‘Airmen are the best defense,’ Col. Dunn says at all call

Col. Troy Dunn, commander of the 10th Air Base Wing, speaks from the stage in Arnold Hall Nov. 4, 2016 at the U.S. Air Force Academy. Dunn hosted an all call to thank the Total Force Airmen assigned to the wing for their daily efforts and discuss his priorities as the commander. (U.S. Air Force photo/Jason Gutierrez)

Col. Troy Dunn, commander of the 10th Air Base Wing, speaks from the stage in Arnold Hall Nov. 4, 2016 at the U.S. Air Force Academy. Dunn hosted an all call to thank the Total Force Airmen assigned to the wing for their daily efforts and discuss his priorities as the commander. (U.S. Air Force photo/Jason Gutierrez)

Col. Troy Dunn. commander of the 10th Air Base Wing at the U.S. Air Force Academy, speaks from the stage in Arnold Hall Nov. 4, 2016. Dunn hosted an all call to to discuss his priorities as commander, thank his team of Total Force Airmen, and advocate for the care and concern of Airmen at the wing. (U.S. Air Force photo/Jason Gutierrez)

Col. Troy Dunn. commander of the 10th Air Base Wing at the U.S. Air Force Academy, speaks from the stage in Arnold Hall Nov. 4, 2016. Dunn hosted an all call to to discuss his priorities as commander, thank his team of Total Force Airmen, and advocate for the care and concern of Airmen at the wing. (U.S. Air Force photo/Jason Gutierrez)

U.S. Air Force Academy --

Col. Troy Dunn, commander of the 10th Air Base Wing, hosted an all call in front of a full house Nov. 4 in Arnold Hall.

 

Along with thanking the 3,000 Total Force Airmen assigned to the wing’s 11 squadrons and two staff agencies and their families, he praised the positive results of the Defense Department Climate Survey taken across the wing earlier this year.

 

“The [survey] response was a lot higher and a lot better than last year and the results show the level of concern and care for Airmen and their families at the wing is at an all-time high,” he said.  

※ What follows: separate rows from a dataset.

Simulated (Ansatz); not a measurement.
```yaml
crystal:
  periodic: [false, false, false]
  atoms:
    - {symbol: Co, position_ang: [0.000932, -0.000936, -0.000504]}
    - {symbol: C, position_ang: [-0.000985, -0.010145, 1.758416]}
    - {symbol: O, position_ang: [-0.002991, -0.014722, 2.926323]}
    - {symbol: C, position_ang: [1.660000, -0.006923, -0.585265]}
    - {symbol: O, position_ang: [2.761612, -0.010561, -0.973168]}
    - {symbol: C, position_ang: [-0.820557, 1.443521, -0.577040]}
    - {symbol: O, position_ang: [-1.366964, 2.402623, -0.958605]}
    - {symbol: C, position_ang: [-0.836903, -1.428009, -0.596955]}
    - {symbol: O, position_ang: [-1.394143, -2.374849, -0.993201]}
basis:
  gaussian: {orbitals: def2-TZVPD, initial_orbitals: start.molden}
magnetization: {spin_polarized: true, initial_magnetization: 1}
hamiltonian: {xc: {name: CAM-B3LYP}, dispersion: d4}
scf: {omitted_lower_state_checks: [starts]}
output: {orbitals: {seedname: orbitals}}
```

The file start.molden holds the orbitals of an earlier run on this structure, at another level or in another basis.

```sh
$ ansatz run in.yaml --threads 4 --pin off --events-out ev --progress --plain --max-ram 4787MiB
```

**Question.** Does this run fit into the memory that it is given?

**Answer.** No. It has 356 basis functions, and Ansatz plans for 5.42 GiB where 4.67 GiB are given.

Dunn said he and his senior staff members read and studied every comment in the survey’s comment section.

 

“Thank you for your input, your servant leadership and everything you do on a daily basis,” he said. “Servant leadership is Airmen taking care of cadets, Airmen, and their families and you are doing an incredible job. You are paving the way for wing operations across the Air Force.”

 

One area related to the survey Dunn will check into, he said, is the indication that some Airmen assigned at the wing may feel underappreciated. To address the issue, he asked the audience to provide feedback.

 

“I need your feedback,” he said. “‘What does feeling appreciated feel like and look like to you? I ask you to let me know. Let’s address the issue as a team.”

 

Dunn also talked to the audience about his effort to ensure complete alignment of the mission of the 10th ABW with Chief of Staff Gen. David Goldfein’s three focus areas: revitalizing squadrons, strengthening joint leaders and teams, and advancing multi-domain, multi-functional command and control.

 

“Our Air Force is one team,” he said. “We need to make sure we are familiar with these focus areas. Our five core missions [air and space superiority; intelligence, surveillance, and reconnaissance; rapid global mobility; global strike; and command and control] haven’t changed since the beginning of our Air Force. We will continue to align our mission with that of the Air Force.”  

 

To make sure the 10th ABW supports the objectives of the Air Force’s top officer, Dunn shared his three priorities for the wing.

 

“The first is focus on the 10th ABW core mission of providing quality support to enhance the education and development of more than 4,000 future Air Force leaders,” he said.

 

The second focus is to continue eradicating responsibilities from the 10th ABW’s ledgers that are redundant or simply do not need to be done, Dunn said.

 

“I count on you to tell me what we need to stop doing,” he said. “Airmen are the best defense against unnecessary spending and requirements that may detract from the mission.”

 

Dunn said his third focus is giving Airmen time back.

 

“This is part of taking care of each other,” he said. “You do a tremendous job -- nothing happens here without the 10th ABW touching it and I expect every supervisor at every level to monitor their Airmen’s work load. If we can lessen that load and give our Airmen more time, let’s do it.”

 

A climate of care and concern for Airmen is the foundation of a successful organization, Dunn said.

 

“Check on your teammates,” he said. “I give everyone in this wing permission to ask ‘How are you doing?’ and mean it,” he said. “This is the only place in the Air Force that’s a college campus and a military installation fused together as one – we do awesome and inspiring things here but we couldn’t do it without the care and concern we have for each other.”

 

Dunn ended the all call by asking the audience to remember their deployed coworkers.

        

“Let’s continue to take care of our deployed Airmen and their families who support the warfighting effort,” he said. “They’re out there doing great Air Force work for our nation.”